Nordea Launches Open Banking Tool For Corporate Clients

Nordic financial services firm Nordea is introducing a new solution to provide corporates with a streamlined financial reporting solution powered by Open Banking.

In an announcement this week, the company said its API-enabled Instant Reporting tool has launched, linking Nordea to third-party solutions that allow corporate users to gain real-time access to financial data across systems. The rollout comes about a year after Nordea introduced its Open Banking platform, which links developers to a suite of APIs to facilitate data connectivity into their own platforms.

“We have been committed to Open Banking from the beginning because we could really see the potential for creating new products and services that bring value to our customers,” said Nordea Open Banking head Gunnar Berger in a statement. “The exciting thing with our new product, Instant Reporting, is that it gives corporates the chance to directly access their real-time data, which will have a big impact on the way they organize their business, freeing up valuable time and resources.”

In another statement, Nordea head of transaction banking Erik Zingmark described Instant Reporting as “the first real commercially viable product” from the company’s Open Banking platform, adding that it “has the potential to benefit many customers.”

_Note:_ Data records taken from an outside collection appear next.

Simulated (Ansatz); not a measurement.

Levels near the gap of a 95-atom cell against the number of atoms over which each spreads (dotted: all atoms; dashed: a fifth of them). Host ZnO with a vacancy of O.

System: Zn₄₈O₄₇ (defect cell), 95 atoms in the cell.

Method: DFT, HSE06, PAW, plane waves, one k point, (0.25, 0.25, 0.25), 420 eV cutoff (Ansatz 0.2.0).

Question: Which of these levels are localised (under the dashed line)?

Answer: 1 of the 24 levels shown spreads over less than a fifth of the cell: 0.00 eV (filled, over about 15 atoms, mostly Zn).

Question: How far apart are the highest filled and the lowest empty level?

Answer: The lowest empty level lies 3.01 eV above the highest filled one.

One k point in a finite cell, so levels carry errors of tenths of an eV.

Last year Nordea released its Future of Payments report, urging the corporate payments industry to become standardized across banks.

The current market, the company’s report said, involves banks using proprietary payment formats, creating a “potential deadlock: Do banks risk losing business by insisting on using their own formats?” Or do corporates limit their choice of bank by insisting on their preferred format?”

The ISO 20022 payments messaging format can be an instrumental component to global payments standardization, particularly as industry heavyweights like SWIFT promote its adoption.

“Over the next four or five years, we expect the experience of corporate payment users to differ in three key ways compared with today,” Nordea’s Head of Cash Management Customer Solutions Claus Richter said in a statement at the time. “First, payments will be faster and often real-time. Second, there is likely to be more choice, and therefore more complexity, in payment partners, including both banks and third parties. Third, we expect to see more intelligence analytics and value-added services beyond the payment itself.”